There exists a belief that women are better at juggling tasks because “managing children, household, and jobs give women a multitasking edge.” This was disproved by scientists in 2019, who found human beings are terrible at multitasking, irrespective of their sex.
Age, on the other hand, might affect one’s ability to switch from one task to another in rapid succession. According to a 2011 study, as one ages, their ability to switch from one task to another decreases — as does their ability to handle interruptions. “The brains of the older adults proved more rigid, failing to disengage from the interruption and reestablish the neural connections needed to switch back,” the researchers found.

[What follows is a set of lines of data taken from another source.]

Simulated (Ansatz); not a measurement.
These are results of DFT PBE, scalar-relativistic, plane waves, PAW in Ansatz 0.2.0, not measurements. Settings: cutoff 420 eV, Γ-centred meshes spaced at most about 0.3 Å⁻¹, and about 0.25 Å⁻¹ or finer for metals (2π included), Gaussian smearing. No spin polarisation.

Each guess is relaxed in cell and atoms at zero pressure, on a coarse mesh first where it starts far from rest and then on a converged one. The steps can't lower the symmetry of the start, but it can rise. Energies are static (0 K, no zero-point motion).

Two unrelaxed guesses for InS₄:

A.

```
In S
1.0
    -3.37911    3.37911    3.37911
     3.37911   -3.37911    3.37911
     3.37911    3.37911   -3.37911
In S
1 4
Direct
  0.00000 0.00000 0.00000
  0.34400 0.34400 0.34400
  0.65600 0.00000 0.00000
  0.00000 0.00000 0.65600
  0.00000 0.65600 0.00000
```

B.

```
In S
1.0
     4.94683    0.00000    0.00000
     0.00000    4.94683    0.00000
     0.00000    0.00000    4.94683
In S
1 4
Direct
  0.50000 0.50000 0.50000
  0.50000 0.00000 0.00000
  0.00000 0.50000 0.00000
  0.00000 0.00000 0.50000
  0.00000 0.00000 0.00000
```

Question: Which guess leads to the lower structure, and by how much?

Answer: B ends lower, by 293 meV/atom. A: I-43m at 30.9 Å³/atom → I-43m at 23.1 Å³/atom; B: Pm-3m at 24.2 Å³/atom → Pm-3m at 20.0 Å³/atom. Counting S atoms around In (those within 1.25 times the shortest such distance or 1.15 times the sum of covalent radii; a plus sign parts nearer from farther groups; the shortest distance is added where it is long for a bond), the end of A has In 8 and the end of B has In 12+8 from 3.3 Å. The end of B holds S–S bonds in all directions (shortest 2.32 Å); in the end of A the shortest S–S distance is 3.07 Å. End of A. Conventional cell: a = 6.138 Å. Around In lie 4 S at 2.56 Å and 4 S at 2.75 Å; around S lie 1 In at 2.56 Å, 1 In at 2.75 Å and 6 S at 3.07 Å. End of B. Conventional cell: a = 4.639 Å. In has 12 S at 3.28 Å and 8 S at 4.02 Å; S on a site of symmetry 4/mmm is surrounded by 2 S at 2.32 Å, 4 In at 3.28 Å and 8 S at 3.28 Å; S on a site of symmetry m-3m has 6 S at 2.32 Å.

Multitasking also comes at a cost — it may actually weaken one’s cognitive abilities, such as paying sustained attention, reasoning, retaining things to memory, and processing auditory or visual inputs. In addition, experts note that shifting between tasks can cost one as much as 40% of their productivity too — suggesting that it might be useful to get done with one task rather than forcing oneself to juggle several things at once.
“Research suggests the more we attempt to multitask, the more we are training ourselves not to focus. We are effectively teaching ourselves that something unknown — an unread email or the next notification — is always more worthy of our attention than whatever task we are meant to be working on,” Martin noted.
Given how I’ve beaten myself up for years because I couldn’t multitask, it’s reassuring to know that humankind itself isn’t wired to do so. So, despite all the articles on how much employers value candidates’ multitasking skills on our social media feeds, it’s okay to not fit into the rather unrealistic and unscientific mold.